A path I often walk near my home.
A path I often walk near my home.

Cutting Back on Wheat, Dairy, and Processed Sugar Helps Prevent Weight Gain

To ease hand pain, I tend to switch from sitting at my desk, where I use a split keyboard and mouse, to working on my laptop directly at some point during the day. I find the variety helps keep me working longer. I also stretch my hands frequently, which helps.

As to the weight gain, I have cut back on wheat, dairy, and processed sugar to help prevent my weight from creeping up when I’m under deadline. I’m also finding this helps with a lot of other areas, such as sleep issues and reducing anxiety.

What If the Story I’m Working On is Terrible?

I would say the biggest emotional challenge is battling self-doubt, which is rooted in anxiety.

To quote Deepak Chopra: “The best use of imagination is creativity. The worst use of imagination is anxiety.”

They are two sides of the same coin and it’s so easy for me to flip into a state of worry. “What if the story I’m writing is actually terrible and I only think it’s funny/enjoyable/worth reading?” “What if it doesn’t sell well?” “What if people hate it?”

I can “what if” myself into a state of paralysis if I’m not careful. But the more I write and study writing, the more I calm down.

My dog, Lucy, walking with me in the woods.
My dog, Lucy, walking with me in the woods.

Does Your Self-Doubt Come at the Same Point in Each Book?

My best friend pointed out to me one day that she noticed a pattern in which I always seem to end up hitting a wall of self-doubt at the same point each book. Huh. Big light bulb moment for me.

Each book starts out with a honeymoon phase. Everything seems perfectly wonderful, the story flows, I’m happy, the characters are fabulous. Then, as the story progresses and things get a little rough for the characters, I start to second guess things.

My characters aren’t comfortable, so I’m not either. They have to do things that create conflict, and I don’t like conflict. I like harmony. So, I tend to start to worry that the book isn’t good.

But now that I know this about myself, I can more easily push on, trusting that it’ll all be okay in the end, and that the conflict is the juicy stuff that makes the story worth reading. Once I reach the end, I feel better.

Then I start editing, which starts a whole new level of fear.

How Voicing Your Self-Doubt Exposes Its Lies

I do a lot of things to help get me through this. One is to talk to my husband, my parents, and my friends (both writers and sane people—LOL). Somehow when I voice what I’m telling myself, I realize that all that self-doubt is built on lies that should be ignored. My books have been reviewed by thousands of readers—real people—who for the most part agree that I can write. I should trust them at their word.

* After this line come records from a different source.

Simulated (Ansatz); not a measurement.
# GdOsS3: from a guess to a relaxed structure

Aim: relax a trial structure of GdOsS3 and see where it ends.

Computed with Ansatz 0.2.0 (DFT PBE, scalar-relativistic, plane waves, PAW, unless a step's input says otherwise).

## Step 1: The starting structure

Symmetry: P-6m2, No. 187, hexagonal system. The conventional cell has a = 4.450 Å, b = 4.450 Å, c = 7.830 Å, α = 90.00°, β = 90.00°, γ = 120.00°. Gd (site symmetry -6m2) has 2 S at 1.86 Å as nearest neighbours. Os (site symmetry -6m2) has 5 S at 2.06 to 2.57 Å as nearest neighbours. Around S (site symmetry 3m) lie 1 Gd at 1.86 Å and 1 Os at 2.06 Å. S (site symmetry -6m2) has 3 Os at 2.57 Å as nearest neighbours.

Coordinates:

Talking to other writer friends also helps because you come to realize that almost all of us are going through the same thing, no matter a person’s level of success.

I also meditate several times a week using an app called Insight Timer. They have every type of meditation you can imagine. For me, meditating on self-confidence and reducing anxiety are key. The more I do this, the less likely I am to allow anxiety to stall my work.

How Authors Can Organize Their Lives

At this start of 2017, I also started using The Authorlife Planner. This one book has helped me not only plan my year, month, week and each day, it has also given me a realistic picture of what I can accomplish in a given period.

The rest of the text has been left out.